Calcutta
Calcutta

Reputation: 1149

WHERE condition to filter JSON data in nested object or array

I have a table in a PostgreSQL database

CREATE TABLE js.orders (
    id serial NOT NULL PRIMARY KEY,
    info json NOT NULL
)

containing 6 rows of JSON data:

select * from js.orders;

returns

 id |                                                info                                                
----+----------------------------------------------------------------------------------------------------
  1 | { "customer": "Kapil", "items": {"product": "Heineken","qty": 6}}
  2 | { "customer": "Satyen", "items": {"product": "Heineken","qty": 18}}
  3 | { "customer": "Rekha", "items": {"product": "Carlsberg","qty": 24}}
  4 | { "customer": "Madhuri", "items": {"product": "Kalyani","qty": 12}}
  5 | { "customer": "Srinivas", "items": {"product": "Kingfisher Strong","qty": 12}}
  6 | { "customer": "Saina", "items": [{"product": "Bira91","qty": 6},{"product": "Kalyani","qty": 6} ]}
(6 rows)

The following 'select' query with a 'where' condition:

SELECT info ->> 'customer' AS customer FROM js.orders WHERE info -> 'items' ->> 'product' = 'Heineken';

returns the correct two rows:

customer 
----------
 Kapil
 Satyen
(2 rows)

However, the following query should return two rows:

SELECT info ->> 'customer' AS customer FROM js.orders WHERE info -> 'items' ->> 'product' = 'Kalyani';

but returns only one row:

    customer     
-----------------
 Madhuri
(1 row)

Obviously, the fact that the row with "customer" : "Sania" has a LIST of "items" instead of a single "items" is causing this problem. How should I modify my query so that the correct number of rows is returned. Or is it that the data has to be reformatted otherwise.

Platform is

'PostgreSQL 14.10 (Ubuntu 14.10-0ubuntu0.22.04.1) on x86_64-pc-linux-gnu, compiled by gcc (Ubuntu 11.4.0-1ubuntu1~22.04) 11.4.0, 64-bit'

Upvotes: 2

Views: 130

Answers (1)

Erwin Brandstetter
Erwin Brandstetter

Reputation: 658757

Your fist issue is that you store structured data as JSON documents instead of plain columns in a relational design, which would be much more efficient for storage and queries.

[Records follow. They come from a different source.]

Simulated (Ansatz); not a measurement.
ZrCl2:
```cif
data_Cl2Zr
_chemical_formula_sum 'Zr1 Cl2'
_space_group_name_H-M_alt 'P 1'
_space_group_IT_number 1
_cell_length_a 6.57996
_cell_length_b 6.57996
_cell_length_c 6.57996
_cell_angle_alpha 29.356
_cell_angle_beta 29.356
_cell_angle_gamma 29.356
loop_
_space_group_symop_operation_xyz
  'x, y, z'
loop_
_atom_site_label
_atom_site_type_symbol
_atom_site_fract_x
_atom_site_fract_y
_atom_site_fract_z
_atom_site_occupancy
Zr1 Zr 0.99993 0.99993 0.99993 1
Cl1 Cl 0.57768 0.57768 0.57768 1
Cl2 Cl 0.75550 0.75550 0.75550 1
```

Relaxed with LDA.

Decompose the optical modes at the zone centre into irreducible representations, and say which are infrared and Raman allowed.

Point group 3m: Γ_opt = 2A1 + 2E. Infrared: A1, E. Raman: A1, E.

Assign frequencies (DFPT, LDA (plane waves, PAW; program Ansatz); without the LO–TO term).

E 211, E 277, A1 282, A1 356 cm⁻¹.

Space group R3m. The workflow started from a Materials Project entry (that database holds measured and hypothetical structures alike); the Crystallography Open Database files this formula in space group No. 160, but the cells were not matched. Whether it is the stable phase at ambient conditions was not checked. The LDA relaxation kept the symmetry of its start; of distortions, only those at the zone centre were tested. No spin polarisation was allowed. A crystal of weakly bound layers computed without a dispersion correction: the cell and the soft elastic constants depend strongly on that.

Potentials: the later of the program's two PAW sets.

Your second issue is that you vary the structure of said JSON documents without need. Some have an object and some an array as value for the key "items". (None have a "list", which does not exist in JSON terminology.) Makes queries more complicated.

While stuck with your unfortunate design, this query with the jsonpath operator @? works, because it processes objects and arrays at the given path in default "lax" mode:

SELECT info ->> 'customer' AS customer
FROM   orders
WHERE  info -> 'items' @? '$.product ? (@ == "Kalyani")';

To only look at objects like your original query:

SELECT id, info ->> 'customer' AS customer
FROM   orders
WHERE  info -> 'items' @? 'strict $.product ? (@ == "Kalyani")';

fiddle

Requires Postgres 12 or later, where the SQL/JSON path language was added. And assumes jsonb as data type, not json. The former is typically preferable anyway.